But I'm curious....When you say the short sale approved by seller, who do you mean? The homeowner or the bank?? It's all up to the bank (lienholder). And if the appraisal came in high, then the contract will need to be renegotiated. Not sure why the listing agent wants to cancel. Again... what does your REALTOR say???
Promotion Realty, Inc.
The seller can accept or reject your offer but then the lender/bank holding the note makes the final decision as to whether or not they are going to accept your offer. If all parties agree then all parties must sign the Purchase & Sale Agreement along with the Real Estate Addendum. If all have accepted your offer you then pay your lender to have the home appraised. If you had an accepted offer and the appraisal came in higher I do not see how the listing agent can cancel the contract. Are you represented by a realtor? If not, I would seek legal counsel.
The process for a short sale if done properly is:
1. The agent determines fair market value range using comparables. If the market value is less than what is owed the agent should advise his/client to hire a real estate attorney.
2. The owner, attorney and agent mert to discuss the plan of action to talk to the lender about doing a short sale.
3. Most times the attorney and the agent will meet with the lender and explain the situation and get the ball rolling to get the lender to allow a short sale, by putting together a package to present facts and figures.
4. The ball is now in the lenders court and they will do their due diligence to have the property appraised and analyze the risk. This step could take a while to get done.
5. Best case scenario is the lender agrees with the data and allows a short sale.

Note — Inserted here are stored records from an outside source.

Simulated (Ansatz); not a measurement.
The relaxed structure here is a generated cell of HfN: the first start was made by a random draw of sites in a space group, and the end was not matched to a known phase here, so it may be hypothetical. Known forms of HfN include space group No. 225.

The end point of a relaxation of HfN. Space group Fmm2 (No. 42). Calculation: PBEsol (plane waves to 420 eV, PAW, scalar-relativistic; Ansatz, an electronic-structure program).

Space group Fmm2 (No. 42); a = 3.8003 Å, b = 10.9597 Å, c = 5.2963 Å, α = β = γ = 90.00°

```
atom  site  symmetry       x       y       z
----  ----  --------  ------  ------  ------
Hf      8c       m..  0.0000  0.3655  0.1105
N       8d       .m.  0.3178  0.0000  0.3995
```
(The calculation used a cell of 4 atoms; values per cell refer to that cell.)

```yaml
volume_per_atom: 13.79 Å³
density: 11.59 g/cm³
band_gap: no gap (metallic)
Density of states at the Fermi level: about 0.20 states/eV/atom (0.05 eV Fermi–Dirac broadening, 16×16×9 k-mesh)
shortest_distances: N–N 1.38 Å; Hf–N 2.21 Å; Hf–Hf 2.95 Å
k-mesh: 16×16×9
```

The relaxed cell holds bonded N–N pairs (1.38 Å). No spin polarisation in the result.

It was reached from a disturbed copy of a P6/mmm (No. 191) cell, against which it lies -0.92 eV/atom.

6. Once this is done, the property is listed for fair market value, agreed to by the lender, however this does not neccessarily mean this is the bottom number they will accept, and it is up to the agent to bring in all offers to present to the seller.
7. This is the tricky part, once the seller accepts an offer, it still needs to be presented to the lender. It is vital to present one offer to the lender, and make sure all the "I"'s are dotted and the "t"'s crossed BEFORE sending in for approval. ( this reduces response time from the lender. Anything not done properly, the lender sends it back and the file goes to the bottom of the pile. The could even reject it and the process has to start all over.)
8. Once the lenders decision is made the transaction moves forward as normal. The lender could also reject it, and the sellers attorney will deal with that scenario and keep everyone updated.
From what you have posted it seems that the sale was not pre-approved but without the lenders approval you really don't have a contract and that you need to discuss with your attorney.
Lenders have gotten a lot faster in their response time, what used to take 90-120 days is down to a couple of weeks to a month tops, on non-pre-approved short sales. A pre-approved short sale usually has a point of contact at the lender that are assigned the case and the approval process takes 7-15 business days.
By what you have posted your agent or your attorney should be able to let you know what's going on.
I've posted a link that goes into the process in more detail. What is posted here is should not be considered legal counsel and you should discuss this matter in detail with your attororg regarding your legal rights and your agent for an updated status. Keep us posted on the developments.
Anyone looking to do a shortsale shpuld be represented by an REALTOR who had been trained and specializes in distressed properties.
The listing agent cannot cancel. Only, the seller can cancel. Do you have a signed contract by ALL parties?
If it is with a bank, the bank would be the one to cancel. Check with your agent ( buyer's agent)
Check with your attorney, also.
Contracts state that the appraisal has to be at least the sales price.
Sounds like the seller said yes but the lender hasn't replied? If the appraisal came in higher, you should expect the lender to look to that as a benchmark. You might have been in a situation where the home was listed low to attract a bid - then the short sale idea would be presented to the lender; in a sense to test the waters. Not certain why the listing agent would want to cancel.
Nonsense with short sales isn't new, there's a reason many avoid them as there is zero compulsion by the parties involved to hold to convention. I avoid them like the plague.